What do you do if you’re entire business relies on delivering streaming video content over the Web to millions of customers, and there are no examples to follow or tools to use? If you’re Netflix, you set the example and build the tools.
Netflix had tremendous success with its original business model shipping movies on DVD to customers in trademark red envelopes. The precision of the shipping logistics, and the efficiency with which Netflix was able to meet user demand and ensure speedy delivery is a case study of its own. But, Netflix also saw the writing on the wall and became one of the first to embrace delivering movies via streaming video over the Internet.
Networking protocols are fairly resilient, and able to get data from Point A to Point B eventually, but streaming content like audio or video is less forgiving. The data needs to be transferred at high speed, and the packets need to arrive in order to avoid buffering or glitchy playback.
Netflix chose Amazon Web Services (AWS) to provide the cloud server infrastructure for delivering its streaming content. Amazon is reliable and resilient, but it is not infallible. When Amazon experiences a massive outage—as it has a few times in the past—it can mean down time for Netflix customers. Netflix, however, works very hard to guard against being affected by issues like that, and—thanks to the Simian Army—it is quite successful.
Simian Army
I spoke recently with Ruslan Meshenberg, director of platform engineering and Josh Evans, director of operations engineering for Netflix to learn more about how Netflix has embraced both DevOps and open source to develop tools that help it deliver high quality streaming video content to customers around the world.
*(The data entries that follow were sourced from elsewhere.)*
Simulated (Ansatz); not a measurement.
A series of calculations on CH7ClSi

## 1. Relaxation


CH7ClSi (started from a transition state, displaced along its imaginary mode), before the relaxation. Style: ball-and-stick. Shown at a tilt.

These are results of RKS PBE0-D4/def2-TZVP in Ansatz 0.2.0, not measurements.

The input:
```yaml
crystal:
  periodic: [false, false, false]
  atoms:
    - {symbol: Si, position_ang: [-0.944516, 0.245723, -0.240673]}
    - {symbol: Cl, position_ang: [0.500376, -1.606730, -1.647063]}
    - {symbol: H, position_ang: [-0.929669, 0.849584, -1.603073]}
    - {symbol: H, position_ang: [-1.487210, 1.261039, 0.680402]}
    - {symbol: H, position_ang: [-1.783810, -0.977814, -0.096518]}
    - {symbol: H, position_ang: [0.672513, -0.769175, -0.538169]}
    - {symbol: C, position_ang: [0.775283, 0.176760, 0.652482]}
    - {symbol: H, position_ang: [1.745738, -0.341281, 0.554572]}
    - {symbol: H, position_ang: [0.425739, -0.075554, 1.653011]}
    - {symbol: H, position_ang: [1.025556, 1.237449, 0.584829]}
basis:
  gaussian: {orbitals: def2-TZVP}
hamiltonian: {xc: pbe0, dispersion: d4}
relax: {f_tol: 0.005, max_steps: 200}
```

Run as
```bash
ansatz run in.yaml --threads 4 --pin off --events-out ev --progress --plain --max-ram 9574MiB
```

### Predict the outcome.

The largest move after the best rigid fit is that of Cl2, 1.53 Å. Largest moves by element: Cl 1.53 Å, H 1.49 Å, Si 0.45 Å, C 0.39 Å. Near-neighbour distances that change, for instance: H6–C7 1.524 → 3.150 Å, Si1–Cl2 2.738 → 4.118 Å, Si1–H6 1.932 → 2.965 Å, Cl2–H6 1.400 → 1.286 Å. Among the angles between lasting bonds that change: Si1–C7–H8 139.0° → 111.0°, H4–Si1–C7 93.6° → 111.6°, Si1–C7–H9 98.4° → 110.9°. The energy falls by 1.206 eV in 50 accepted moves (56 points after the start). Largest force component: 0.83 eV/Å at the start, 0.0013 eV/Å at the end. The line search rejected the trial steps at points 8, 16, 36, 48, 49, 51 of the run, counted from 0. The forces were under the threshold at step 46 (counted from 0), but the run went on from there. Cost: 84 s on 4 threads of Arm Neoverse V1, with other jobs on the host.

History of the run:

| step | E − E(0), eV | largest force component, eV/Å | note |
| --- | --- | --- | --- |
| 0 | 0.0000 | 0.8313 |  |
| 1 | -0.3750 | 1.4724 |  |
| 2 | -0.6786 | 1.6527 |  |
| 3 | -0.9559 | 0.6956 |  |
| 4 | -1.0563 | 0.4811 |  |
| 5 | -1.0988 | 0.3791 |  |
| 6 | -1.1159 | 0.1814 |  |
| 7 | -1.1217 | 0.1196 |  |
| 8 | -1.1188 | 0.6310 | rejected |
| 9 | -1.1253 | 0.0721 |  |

Simian Army is the name Netflix has given its suite of automated tools engineered to stress test the Netflix infrastructure and proactively identify weaknesses so Netflix can resolve them. The Simian Army is comprised of tools like ChaosMonkey, ChaosGorilla, and ChaosKong.
Josh explained that when you’re dealing with a massively distributed system like the Netflix cloud infrastructure, it’s inevitable that you will encounter bugs. Rather than waiting for issues to surface, Netflix uses the Simian Army to intentionally induce failure on its own terms, so that issues can be identified and fixed before they impact customers.
ChaosMonkey wreaks havoc on an individual server or cluster level—randomly shutting down servers to make sure that automated resilience works, and that redundant systems pick up the slack so content delivery is not interrupted. ChaosGorilla works on a larger scale by taking out entire AWS zones, and ChaosKong takes the concept to a national level by randomly shutting down the East Coast or West Coast regions of AWS to ensure traffic is automatically redirected to the remaining region.
There are also other tools in the Simian Army. JanitorMonkey keeps everything tidy by cleaning up unused EC2 resources. As the name implies, its job is to automatically clean up after developers. Then there’s ConformityMonkey, which checks for EC2 instances that are not conforming to predefined rules for best practices.
Netflix lets the Simian Army roam free causing random chaos, but only Monday through Friday between the hours of 9am and 3pm when managers and developers are present to address any urgent situations that might be caused inadvertently. In some cases the tools take automated corrective action, and in some they simply generate an alert and escalate the issue to the appropriate group or individual.
Embracing Open Source
One of the things that makes the Simian Army unique is that Netflix created these tools out of necessity. Netflix was blazing a trail on the cutting edge of delivering content from the cloud, and there simply were no commercial tools available to do the things Netflix needed to do.
In the early stages of scaling cloud services to meet demand, Netflix frequently stumbled and hit a variety of walls. Netflix was a pioneer in delivering content through the cloud at this scale, but the open source community has experience, and an established understanding of working with a distributed environment.
By marshaling the resources of the open source community, Netflix was able to get more eyes on the code, and enlist the volunteer support of hundreds or thousands of developers to help refine and improve the tools in the Simian Army, and other tools Netflix has developed. Ruslan and Josh also explained that there is an unintended benefit of cooperating with the open source community: in-house developers are more diligent when they know that the code they write will be exposed to the general public.
Netflix doesn’t just take advantage of the open source community; it also makes its tools available to the general public through the Netflix Open Source Software Center on Github. There are tools for availability (like the Simian Army), cloud management, persistent systems, infrastructure services, developer productivity, and more—all available for free for anyone who wishes to use them.
Culture of Freedom and Responsibility
Lots of organizations talk a good game. It’s easy to come up with a profound mission statement, or an insightful set of company values. Actually living up to them, however, is a whole different story. Netflix prides itself on building a culture of freedom and responsibility.
The Netflix culture is part of what makes the company so successful, and why Netflix has been able to achieve what it has in the realms of DevOps and open source. Netflix believes in finding highly skilled, seasoned engineers and developers, and allowing them the autonomy to get their jobs done and own responsibility for what they produce.
Other organizations can learn a lot from Netflix. Netflix has paved new paths for DevOps, set the bar for collaborating with the open source community, and established a culture of success that any company could benefit from adopting.